LGBT rights groups yesterday praised the Executive Yuan for adhering to the Council of Grand Justices’ Constitutional Interpretation No. 748, saying that the Cabinet’s draft bill on same-sex marriage is “viable,” but conservative groups said that it contradicted the result of one referendum.
“We are happy and relieved that the Executive Yuan did not concede to anti-LGBT groups, but chose a more difficult path: to adhere to the constitutional interpretation and grant same-sex partners the right to register as married couples,” Taiwan Alliance to Promote Civil Partnership Rights member Hsu Hsiu-wen (許秀雯) told a news conference in Taipei.
Before Premier Su Tseng-chang (蘇貞昌) on Wednesday evening revealed that the bill had tentatively been named the “enforcement act of Judicial Yuan Interpretation No. 748,” many civic groups had been concerned that it would be a same-sex partnership law instead of a same-sex marriage law.
Photo: Chien Jung-fong, Taipei Times
“The name of the bill is pretty different from what many of us had expected, as naming a law after a constitutional interpretation is unprecedented,” Hsu said.
An apparent attempt to reduce political opposition against same-sex marriage, “if giving the bill a neutral name could prevent unnecessary debate, we say that is a viable approach,” she said.
However, although the bill applies most of the marriage rights stated in the Civil Code to same-sex couples, there is still room for improvement, she said.
For examples, the bill does not allow same-sex couples to adopt children together and does not mention whether they can be considered “infertile couples” according to assisted reproduction laws, she said.
It also does not address international same-sex marriages, which are illegal because the Act Governing the Choice of Law in Civil Matters Involving Foreign Elements (涉外民事法律適用法) stipulates that international marriages are only effective when both countries recognize the union, she said.
The alliance would pay close attention to the Legislative Yuan’s review of the bill and hopes to see it become more refined in the future, she added.

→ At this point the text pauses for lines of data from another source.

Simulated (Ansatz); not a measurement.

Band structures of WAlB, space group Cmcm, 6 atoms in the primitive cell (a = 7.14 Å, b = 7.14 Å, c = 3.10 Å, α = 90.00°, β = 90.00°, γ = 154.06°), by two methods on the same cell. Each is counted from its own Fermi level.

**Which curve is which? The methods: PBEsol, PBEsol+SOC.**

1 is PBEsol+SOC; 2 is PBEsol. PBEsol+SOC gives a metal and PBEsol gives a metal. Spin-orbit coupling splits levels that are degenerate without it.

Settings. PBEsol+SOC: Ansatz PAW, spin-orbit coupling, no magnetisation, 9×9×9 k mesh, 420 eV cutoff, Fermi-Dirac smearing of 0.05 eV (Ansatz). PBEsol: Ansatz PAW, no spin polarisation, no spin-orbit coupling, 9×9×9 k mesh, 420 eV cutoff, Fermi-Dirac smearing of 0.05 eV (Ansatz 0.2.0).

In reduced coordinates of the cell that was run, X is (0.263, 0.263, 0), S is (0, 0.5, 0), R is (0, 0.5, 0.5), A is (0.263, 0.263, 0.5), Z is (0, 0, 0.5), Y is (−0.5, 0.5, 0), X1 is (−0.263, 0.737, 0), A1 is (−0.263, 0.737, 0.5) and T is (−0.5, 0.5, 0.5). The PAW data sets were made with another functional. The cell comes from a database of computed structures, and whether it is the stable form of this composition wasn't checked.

Veteran gay rights advocate Chi Chia-wei (祁家威), who requested the constitutional interpretation, said that he was happy with the Cabinet’s decision, adding that he believes Su has a good chance to run for president representing the Democratic Progressive Party.
“Overall, I would give this draft bill a score of 85 out of 100. It is not an A plus, but it is at least an A-minus,” he said.
Legislators could make certain changes when reviewing the bill, but they should ensure that it does not contravene the constitutional interpretation, he added.
Coalition for the Happiness of Our Next Generation convener Yu Hsin-yi (游信義) said that the Executive Yuan had ignored the referendum he proposed that opposed same-sex marriage.
The Cabinet’s draft aims only to implement the constitutional interpretation and not the referendum result, he told a news conference.
Yu’s referendum proposal stipulated retaining the definition of marriage in the Civil Code as a union between a man and a woman. It garnered 7,658,008 “yes” votes and 2,907,429 “no” votes when it was put to a vote on Nov. 24.
The referendum showed that more than 7,658,000 people believed that marriage should be between a man and a woman, he said.
To implement the referendum result, the government should add an additional provision to the Civil Code limiting marriage to unions between a man and a woman, Yu said.
“That marriage should be between a man and a woman, with one husband and one wife, should never be challenged,” he added.
While the Civil Code already states that “an agreement to marry shall be made by the male and the female parties in their own concord,” it does not constitute a clear definition of marriage, he said.